Mistook being seen for being understood
I used to think the hardest part of losing someone was learning how to live without them.
Lately, I am starting to think it is something else - how much of yourself you gave away...
I used to think the only way to honor what we had was to keep the ache alive. To carry the disappointment like a small, sharp stone in my pocket. But I have begun to understand the difference between holding on and remembering.
Holding on asks the past to stay alive.
Remembering allows it to become true.
I spent years believing that if someone understood me completely, I would finally know who I was. As if being understood was the destination. As if another person's certainty could answer questions I could not answer for myself.
The quieter grief comes afterward.
It arrives when they leave, or when their understanding changes, and you find yourself searching for the person you thought they had confirmed you were.
For the longest time, I believed that if I could mirror someone I cared for deeply, I would finally see who I was supposed to be. Instead, I was left standing in the silence of my own skin, realizing that looking for yourself in someone else is a beautifully tragic detour disguised as love.
I look back now at the moments where I should have been gentler. For a while, I treated those moments like evidence against myself. These days, I see them differently. They were messy, clumsy attempts by someone who cared too much to know how to carry it safely.
What surprises me most is that I spent years grieving people who could not stay while barely noticing that I was grieving myself as well.
Not the self I truly was.
The self I imagined I would become if only I were loved correctly, understood completely, or chosen without hesitation.
There is a particular loneliness in realizing that no one can hand you back to yourself. No relationship can answer that question on your behalf.
And yet there is relief in that realization too.
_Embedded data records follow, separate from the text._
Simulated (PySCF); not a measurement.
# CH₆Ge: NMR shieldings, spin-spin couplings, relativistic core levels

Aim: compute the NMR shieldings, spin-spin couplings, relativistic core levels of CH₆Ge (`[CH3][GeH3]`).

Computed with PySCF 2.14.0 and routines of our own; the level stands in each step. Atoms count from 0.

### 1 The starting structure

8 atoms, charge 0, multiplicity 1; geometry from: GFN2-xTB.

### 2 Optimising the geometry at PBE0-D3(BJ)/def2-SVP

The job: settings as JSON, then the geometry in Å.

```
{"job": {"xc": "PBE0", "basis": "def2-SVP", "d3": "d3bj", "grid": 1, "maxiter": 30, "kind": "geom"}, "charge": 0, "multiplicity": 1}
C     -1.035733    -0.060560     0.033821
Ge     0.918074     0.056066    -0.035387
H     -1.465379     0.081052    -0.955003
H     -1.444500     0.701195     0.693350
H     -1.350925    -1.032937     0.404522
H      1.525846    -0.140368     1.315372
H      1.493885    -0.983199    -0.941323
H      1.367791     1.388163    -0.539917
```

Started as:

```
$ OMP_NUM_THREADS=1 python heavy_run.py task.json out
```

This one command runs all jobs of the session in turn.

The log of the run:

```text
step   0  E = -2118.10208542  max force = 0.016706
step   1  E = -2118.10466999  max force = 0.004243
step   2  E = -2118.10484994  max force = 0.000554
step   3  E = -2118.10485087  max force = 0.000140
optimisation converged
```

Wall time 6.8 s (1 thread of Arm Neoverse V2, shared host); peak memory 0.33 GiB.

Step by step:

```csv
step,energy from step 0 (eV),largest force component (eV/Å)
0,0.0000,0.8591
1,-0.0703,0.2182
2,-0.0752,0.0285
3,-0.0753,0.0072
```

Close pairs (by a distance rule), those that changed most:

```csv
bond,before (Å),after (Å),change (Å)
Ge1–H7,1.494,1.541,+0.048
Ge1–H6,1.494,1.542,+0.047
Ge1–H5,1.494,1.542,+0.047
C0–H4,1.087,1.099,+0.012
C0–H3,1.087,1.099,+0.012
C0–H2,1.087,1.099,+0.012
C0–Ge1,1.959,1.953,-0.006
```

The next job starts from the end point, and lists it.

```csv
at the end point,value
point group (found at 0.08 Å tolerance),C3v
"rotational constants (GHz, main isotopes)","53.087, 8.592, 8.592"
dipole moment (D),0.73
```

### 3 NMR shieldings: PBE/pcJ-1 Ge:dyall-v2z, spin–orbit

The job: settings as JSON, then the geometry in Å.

The person I kept searching for in other people's eyes was never waiting there. The search was doomed not because the love was false, but because the destination was wrong.
I am beginning to understand that the mirrors I held up for others were not only for them. They were also a desperate attempt to catch a glimpse of my own worth.
These days, I am trying to meet myself without a witness.
Not as a reflection. Not as a role.
Not as someone's certainty.
But just as a person.
And perhaps the quiet grief of not finding yourself is eventually replaced by the quiet practice of becoming.